I'd even argue (and from a scientific perspective I'm way out on a limb) that atoms themselves possess a certain degree of consciousness, insofar as an atom can a) sense another atom and b) react to what it senses (ie, moving towards something that attracts it, away from something that repels it.)


Now, you can't talk about the measurement problem without talking about entanglement. The simplest way I can put entanglement is this: entanglement is what happens when the wavefunctions of two previously separate systems merge. After entangling, neither system can be described in isolation, for their have become one system. This is very important.
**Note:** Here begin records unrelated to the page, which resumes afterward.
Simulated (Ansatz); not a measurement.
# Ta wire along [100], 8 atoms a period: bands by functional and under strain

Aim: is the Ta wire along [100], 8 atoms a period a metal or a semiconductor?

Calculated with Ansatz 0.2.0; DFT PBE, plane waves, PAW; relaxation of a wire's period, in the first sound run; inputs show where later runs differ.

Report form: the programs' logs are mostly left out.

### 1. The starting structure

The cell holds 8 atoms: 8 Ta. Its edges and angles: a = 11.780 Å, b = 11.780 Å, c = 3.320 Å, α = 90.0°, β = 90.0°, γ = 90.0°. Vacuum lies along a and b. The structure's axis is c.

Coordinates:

Now, you have an atom, alone in space. Un'observed', its wave function smears out. Then it gets perturbed by another atom; this constitutes observation, and the wave-function collapses. Those two atoms, however, are now a single system; merely by coming into contact, they have entangled, and are now described by a single wavefunction, which again smears out until it's 'observed' (ie, brought into contact with, perturbed, etc) by something outside itself ... which then merges ...and so on ... until you get to the level of the entire Universe.


Me: And how would you define consciousness? I always thought of it as something similar to sentience. Self-awareness. Animals are somewhat conscious but I wouldn't say rocks are. I'd even go so far as to say plants are probably conscious.



Matt: Even rocks have consciousness. Everything does. Consciousness is inherent in matter. Neither can exist without the other.